As any wise parent, teacher or leader knows — there are always two sides to every story. I was reminded of that basic fact when I heard President Trump declare during his hour-long speech to Congress that he was going to create a new office to especially address Victims of Immigration Crime Engagement, otherwise known by its catchy acronym VOICE.

My immediate thought listening to President Trump was: What about the immigrant victims of crimes committed by citizens?

No one in the White House seems to be thinking about that side of the story and there’s a reason. Several times during his prime-time speech, Trump implied that he still sees Latino immigrants as “bad hombres” and murderers. He highlighted the sad scenarios of four different families, who were his gallery guests, and who each had lost a loved one at the hands of undocumented immigrants.

These grieving family members were a poignant symbol to viewers of just what kinds of bad things are done by undocumented Latino immigrants. Yet, again, no one cared to present the other side of the same sad story.
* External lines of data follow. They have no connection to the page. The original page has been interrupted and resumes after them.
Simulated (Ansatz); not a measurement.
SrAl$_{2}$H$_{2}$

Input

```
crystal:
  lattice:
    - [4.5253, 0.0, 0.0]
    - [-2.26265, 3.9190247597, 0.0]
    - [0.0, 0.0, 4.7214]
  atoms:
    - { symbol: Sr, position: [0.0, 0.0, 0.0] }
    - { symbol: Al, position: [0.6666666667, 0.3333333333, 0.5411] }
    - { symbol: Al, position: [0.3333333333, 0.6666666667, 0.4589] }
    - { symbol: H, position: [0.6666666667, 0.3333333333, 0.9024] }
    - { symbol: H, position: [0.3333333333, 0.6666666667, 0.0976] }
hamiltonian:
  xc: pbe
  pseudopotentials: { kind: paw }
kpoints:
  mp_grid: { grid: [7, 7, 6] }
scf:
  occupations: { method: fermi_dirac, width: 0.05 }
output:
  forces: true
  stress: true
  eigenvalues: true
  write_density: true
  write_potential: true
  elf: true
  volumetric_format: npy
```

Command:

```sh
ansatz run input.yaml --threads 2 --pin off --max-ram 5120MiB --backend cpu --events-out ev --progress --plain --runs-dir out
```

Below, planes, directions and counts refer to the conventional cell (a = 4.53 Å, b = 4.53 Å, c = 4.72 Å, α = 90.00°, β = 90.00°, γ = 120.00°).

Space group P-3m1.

It doesn’t matter to Trump, or his supporters ignorant of crime statistics, that in reality murders comprise a small percentage of crimes committed by noncitizens, regardless of their legal status, and that’s according to data from the U.S. Sentencing Commission.

Combine that truth with the Congressional Research Service findings that the vast majority of undocumented immigrants don’t even fit in the category of aggravated felons, whose crimes are typically murder, drug trafficking or illegal trafficking of firearms, and one begins to see a story where selective truth takes precedence over basic facts.

It doesn’t help either that Trump can boast that, as a result of his Immigration Executive Order, Homeland Security has been finding those “bad” guys and deporting them. The part he’s not telling is that some of those immigrants picked up have been DREAMers, young people brought to the U.S. by their parents when they were children. In some cases, the only charge against them has been that they overstayed their visas — something, that as children, they had no control over.

Murder is a heinous act — no matter the victim. Yet, to plant the suggestion that it’s only citizens being victimized does a gross injustice to the truth and the other side of this story.

Take for example, the murder of Luis Ramírez in Shenandoah, PA. The 25-year-old father of two was beaten to death by a several teen football players who were heard shouting “Go back to Mexico.”

Or the case of Mardoquo Sincal Jochola, from Guatemala, who lived in Philadelphia and was “sucker-punched” to death.

Or the senseless stabbing of Marcelo Lucero, an Ecuadorian immigrant who was murdered by a group of Long Island teens who were enjoying a game of  “beaner hopping.”

Or the near-fatal beating of Guatemalan immigrant Damian Merida, who was beaten by six Massachusetts boys and left with a traumatic brain injury — as good as dead.

Or the sad murder of Onesimo Marcelino Lopez-Ramos, an 18-year-old whose head was bashed in with a rock by a trio of Florida teens who were playing a game, called “Guat hunting,” targeting Latino immigrants to rob.

In each of these cases, and more that exist, innocent Latino immigrants were targeted and victimized by their assailants. They left behind an unfillable hole in the hearts of their parents, children, siblings and friends, just like any other victims of senseless murders.

And yet, their families and friends, don’t characterize or demonize all Americans as being murderers.

It’s a side of the story that more Americans need to know — and learn.

(Featured PhotoJoselo Lucero had followed his older brother, Marcelo, from their hometown in Ecuador to the Village of Patchogue. Shocked by his brother’s murder, Joselo soon called out for justice for his brother and brought attention to the problem of anti-immigrant violence in the area. Thrust into the public eye after his brother’s death, Joselo urges the town to come together so that Marcelo’s death will not have been in vain. Source: usdoj.gov)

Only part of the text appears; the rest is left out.